HOMEWRECKER

Producers:  Precious Chong, Lex Emanuel, Alex Essoe, Zach Gayne, Josh Mandel, Kyra Rogers and Ben Umstead   Director: Zach Gayne   Screenplay:  Precious Chong and Alex Essoe   Cast: Alex Essoe, Precious Chong, Kris Siddiqi, Anthony Matthew, Christopher Roche, Courtney Gayne, Lexi Gayne and Jeanie Celleja   Distributor: Dark Star Pictures and Uncork’d Entertainment

Grade:  D

A viewer looking for a movie that’s basically a prolonged comic catfight—if there should be anyone like that—is directed to Zach Gayne’s directorial debut, which presumably wants to say something about the fragility of female solidarity but winds up as nothing more than a violent farce based on that old standby, a romantic triangle, though in this instance one of the players is clearly demented. 

Co-written by its stars, “Homewrecker” begins by introducing Michelle (Alex Essoe) and Lynda (Precious Chong) at an exercise class.  Dark-haired, married Michelle is a serious-minded interior decorator and blonde Lynda a flightier motor-mouth who follows her into a coffee bar where she opens her laptop to work.   But Lynda won’t have it; chattering on, she tells Michelle, always looking for a job, that she’s in the market to have her house redone, and invites her to drive there with her to check out the space. 
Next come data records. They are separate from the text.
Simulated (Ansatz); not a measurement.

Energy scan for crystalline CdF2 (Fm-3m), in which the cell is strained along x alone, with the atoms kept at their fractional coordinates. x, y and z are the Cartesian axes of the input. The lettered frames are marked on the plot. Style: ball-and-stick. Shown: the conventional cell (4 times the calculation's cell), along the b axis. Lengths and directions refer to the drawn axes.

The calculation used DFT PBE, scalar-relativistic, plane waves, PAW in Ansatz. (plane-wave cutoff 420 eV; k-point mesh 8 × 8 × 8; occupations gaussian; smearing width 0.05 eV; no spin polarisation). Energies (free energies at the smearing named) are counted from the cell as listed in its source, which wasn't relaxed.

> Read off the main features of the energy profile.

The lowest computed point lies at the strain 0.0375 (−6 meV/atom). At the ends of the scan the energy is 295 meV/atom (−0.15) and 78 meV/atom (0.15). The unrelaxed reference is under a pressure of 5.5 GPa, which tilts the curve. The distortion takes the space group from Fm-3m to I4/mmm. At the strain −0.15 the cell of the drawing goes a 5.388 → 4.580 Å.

Once they get there, however, it quickly becomes clear that Lynda’s bonkers.  She rambles on about her high school days, insists that the two play a video game involving “party hunks,” and asks intrusive questions about Michelle’s home life.  When Michelle tries to leave, Lynda will have none of it, resorting to force to keep her captive.  It will eventually be revealed why with the arrival of her boyfriend (Kris Siddiqi).

Most of the running-time is devoted to repeated attempts by Michelle to escape, only to be foiled each time and treated ever more brutally.  The recurrent battles are, one supposes, meant to be amusing, but they’re too nasty to be amusing while not well-enough choreographed or shot (by Delaney Siren) to be genuinely compelling.  The repetitiveness of it all is exacerbated by the scattershot editing (by Gayne and Gary Chan), which makes the string of episodes boring as well  Despite running well under ninety minutes, the picture drags badly, despite the efforts of composer Dough Martsch to perk it up.  

There’s some modest compensation in the garish look of the movie, in which Chong (as art director) seems to have played a prominent role, but it doesn’t make up for her screechy, one-note on-screen performance. Essoe is more subdued as the victimized Michelle, but she can’t make the character seem anything less than a dippy dumbbell.  “Homewrecker” is essentially a two-hander, though Kris Siddiqi shows up toward the close to prove that the women don’t hold a monopoly on mediocre acting.

Though it’s proverbially said that brevity is the soul of wit, the fact that “Homewrecker” is short doesn’t keep it from being silly, unpleasant and dull.